God, help us all, please, to experience, to be, and to share your love in our lives and, therefore, the world at large. In your name, we pray. Amen.

Post-a-day 2022

All are welcome

Ironically, this song was sung at Mass on Sunday. Tonight, my love was at an event, and he very much had an interaction that specified that all are not welcome there in particular. And that really sucked for me, somehow, I guess considering how he had to be with being unwelcome somewhere, especially somewhere that had seemed so welcoming to him before. It kind of crushed me how there had been an almost 180° turn there. Only those who want to be only here are welcome here… that must be their inner motto there. And I think that is the case for many things right now. It then becomes an “us versus them” battle, when that is so often the case. Why must we keep doing this to ourselves and to one another? Why must we battle each other at all? What is truly in the way of accepting and embracing people exactly as they are, flaws and beauties and all, ourselves included? Why do we resist it so? Because it’s easier in the moment?

Post-a-day 2022

Sierra

He is preparing to test for his pilot license. I always liked the idea of the pilot’s alphabet, and took strides when I was younger to learn it somewhat. So, on the way home from school one afternoon, I am on the phone with him and decide to get myself back up to speed on the alphabet (seeing a show he knows them all and can support me easily with this, plus I feel like he might enjoy my delight in something he loves [if for different reasons]). I remember more than half of them, but there’s a handful he had to guide me to figure out or just directly tell me.

“Hmm… Okay, let’s see,” I say. “India, Lima, Oscar, Victor, Echo, Yankee, Oscar, Uniform,” I say, slight pauses and a rolling casualness to my list-sounding words.

“Sierra,” he adds….

“What?” I ask him.

He tells me it was another of the ones with which I had struggled. ::facepalm

Honey, I tell him. I wasn’t listing ones I hadn’t remembered. I was saying something.

He’s surprised, and needs me to start again. Before I finish, however, he gets it. He is actually listening this time, instead of passively making sure I was saying only real words in the alphabet. 😛 We cracked up about it, and it was definitely an added delight to my practice session.

Plus, now, as a regular response to one of us telling the other that we love him or her, instead of saying, “I love you, too,” we sometimes reply, “Sierra,” because that had been his response to my declaration during practice that day. 😛 Same meaning, but shorter and filled with extra history and goofiness and meaning.

Total nerds, yes. I know. Sierra.

Post-a-day 2022

Tidying

I guess I could use that for now, since it’s here. Would it fit over there? No. It could go here… It’s heavy, though. I’ll have to use the dolly or else ask him to move it. I don’t particularly want to involve him in it, though. … I could just leave it there and still put the stuff in it…(even though that is absolutely absurd and ridiculous…)

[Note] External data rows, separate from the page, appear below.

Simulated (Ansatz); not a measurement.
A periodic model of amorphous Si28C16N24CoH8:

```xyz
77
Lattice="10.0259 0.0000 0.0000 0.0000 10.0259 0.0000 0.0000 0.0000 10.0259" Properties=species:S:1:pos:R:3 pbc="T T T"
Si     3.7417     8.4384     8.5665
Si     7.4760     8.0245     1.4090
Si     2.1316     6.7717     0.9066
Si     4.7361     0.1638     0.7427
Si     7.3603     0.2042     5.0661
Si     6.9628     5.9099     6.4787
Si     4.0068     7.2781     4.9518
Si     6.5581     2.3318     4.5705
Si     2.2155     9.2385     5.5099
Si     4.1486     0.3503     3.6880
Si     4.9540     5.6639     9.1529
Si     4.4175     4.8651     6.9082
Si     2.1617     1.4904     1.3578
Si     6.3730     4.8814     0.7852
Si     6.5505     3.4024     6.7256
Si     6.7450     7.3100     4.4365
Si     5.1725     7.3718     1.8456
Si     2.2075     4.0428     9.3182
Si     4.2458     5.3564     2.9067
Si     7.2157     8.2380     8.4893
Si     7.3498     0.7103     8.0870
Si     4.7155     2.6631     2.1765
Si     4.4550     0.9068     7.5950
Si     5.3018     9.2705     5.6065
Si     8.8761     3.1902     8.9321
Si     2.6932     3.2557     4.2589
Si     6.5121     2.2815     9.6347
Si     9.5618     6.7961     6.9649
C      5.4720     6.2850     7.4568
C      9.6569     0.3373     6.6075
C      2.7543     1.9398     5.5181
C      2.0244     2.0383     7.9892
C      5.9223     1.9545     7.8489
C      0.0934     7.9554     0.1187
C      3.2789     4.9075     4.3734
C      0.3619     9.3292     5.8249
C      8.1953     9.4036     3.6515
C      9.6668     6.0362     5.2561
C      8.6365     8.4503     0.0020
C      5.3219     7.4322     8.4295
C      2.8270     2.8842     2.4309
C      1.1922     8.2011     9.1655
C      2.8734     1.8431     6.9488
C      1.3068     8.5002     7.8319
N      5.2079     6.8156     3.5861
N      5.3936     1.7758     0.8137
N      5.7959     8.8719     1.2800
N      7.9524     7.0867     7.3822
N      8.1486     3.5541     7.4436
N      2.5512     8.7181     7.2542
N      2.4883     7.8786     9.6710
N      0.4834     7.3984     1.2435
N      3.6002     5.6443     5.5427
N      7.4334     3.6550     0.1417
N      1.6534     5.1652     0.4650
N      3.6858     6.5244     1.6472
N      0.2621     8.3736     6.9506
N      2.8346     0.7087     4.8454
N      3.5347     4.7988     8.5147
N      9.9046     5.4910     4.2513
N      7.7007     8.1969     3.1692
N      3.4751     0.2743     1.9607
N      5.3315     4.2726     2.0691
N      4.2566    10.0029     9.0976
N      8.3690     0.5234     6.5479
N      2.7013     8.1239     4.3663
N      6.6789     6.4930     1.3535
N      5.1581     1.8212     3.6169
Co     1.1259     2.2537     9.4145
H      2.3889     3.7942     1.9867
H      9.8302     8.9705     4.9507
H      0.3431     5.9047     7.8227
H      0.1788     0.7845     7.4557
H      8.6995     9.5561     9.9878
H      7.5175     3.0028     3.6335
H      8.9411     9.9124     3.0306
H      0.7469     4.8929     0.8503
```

Deal. Done. Let’s do it now.

Post-a-day 2022

Fear

I have been experiencing depression and lots of other negative emotions lately, with a lot of it sourced from my gym, which has always been a place of welcome and homeyness and safety. With new management and a new organization to who does what, the entire experience has changed… and it hasn’t been for the good on our end. There is so much potential available to it, but it has been a very rocky start. And my man and I have certainly gotten the rough and short end of it all. What makes it worse is that the people running it all likely have no earthly idea… even though they’re kind of the ones causing it, both directly and indirectly.

So, I’ve been wanting to leave the gym the past month-ish. But I haven’t found anything that offers the same fitness opportunity yet, so I haven’t left. (That’s how bad it has been, yes.) Since there is nowhere else to go right now, I am seeing if we can work this out here, at least for the time being. Perhaps brutal honesty is what is truly needed.

I reached out to the person in charge today, asking to schedule a meeting within the next week-ish. It was a positive response. Now, we just have to align on a time.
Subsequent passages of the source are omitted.